I’ve been following Tullian Tchividjian’s passionate advocacy of the sufficiency of the gospel and the discussions he’s had with others who want to drive people to law for sanctification. Two people at our church have brought up Tchividjian’s latest book,Jesus + Nothing = Everything, so I thought it was about time I read it. This snippet is from a section of the book subtitled, “The Greatest Threat”:
The Bible makes it clear that the gospel’s premier enemy is one we often call “legalism.” I like to call it performancism. Still another way of viewing it, especially in its most common manifestation in Christians, is moralism. Strictly speaking, those three terms — legalism, performancism, and moralism — aren’t precisely identical in what they refer to. But there’s so much overlap and interconnection between them that we’ll basically look at them here as one thing.

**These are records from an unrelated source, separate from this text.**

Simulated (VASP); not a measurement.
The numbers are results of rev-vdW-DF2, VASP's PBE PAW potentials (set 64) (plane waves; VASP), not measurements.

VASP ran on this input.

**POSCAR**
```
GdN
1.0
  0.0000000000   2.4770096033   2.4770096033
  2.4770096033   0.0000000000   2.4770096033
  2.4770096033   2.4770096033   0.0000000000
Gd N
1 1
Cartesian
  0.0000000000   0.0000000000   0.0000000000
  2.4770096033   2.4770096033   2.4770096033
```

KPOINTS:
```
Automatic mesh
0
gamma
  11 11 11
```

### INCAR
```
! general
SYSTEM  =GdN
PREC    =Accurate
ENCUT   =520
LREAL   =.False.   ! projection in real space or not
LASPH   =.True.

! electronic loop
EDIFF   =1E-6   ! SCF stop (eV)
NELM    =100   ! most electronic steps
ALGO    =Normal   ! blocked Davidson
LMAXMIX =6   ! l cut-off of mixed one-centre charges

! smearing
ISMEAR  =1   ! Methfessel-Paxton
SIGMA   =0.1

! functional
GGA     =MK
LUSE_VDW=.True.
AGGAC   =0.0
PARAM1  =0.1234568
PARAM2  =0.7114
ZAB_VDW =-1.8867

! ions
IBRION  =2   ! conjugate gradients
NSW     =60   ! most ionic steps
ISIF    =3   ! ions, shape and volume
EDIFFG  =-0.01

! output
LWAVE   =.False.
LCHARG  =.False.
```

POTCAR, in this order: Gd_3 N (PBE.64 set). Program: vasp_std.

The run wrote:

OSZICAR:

And what really is that one thing?
Well, it shows up when we fail to believe the gospel. It shows up when behavioral obligations are divorced from gospel declarations, when imperatives are disconnected from gospel indicatives. Legalism happens when what we need to do, not what Jesus has already done, becomes the end game.
Our performancism leads to pride when we succeed and to despair when we fail. But ultimately it leads to slavery either way, because it becomes all about us and what we must do to establish our own identity instead of resting in Jesus and what he accomplished to establish it for us. In all its forms, this wrong focus is anti-gospel and therefore enslaving.
Tchividjian, Tullian.Jesus + Nothing = Everything. Wheaton, IL: Crossway, 2011. Print. (p. 45–46)
I haven’t completed the book yet, but I’d recommend it on having read the first third of it alone.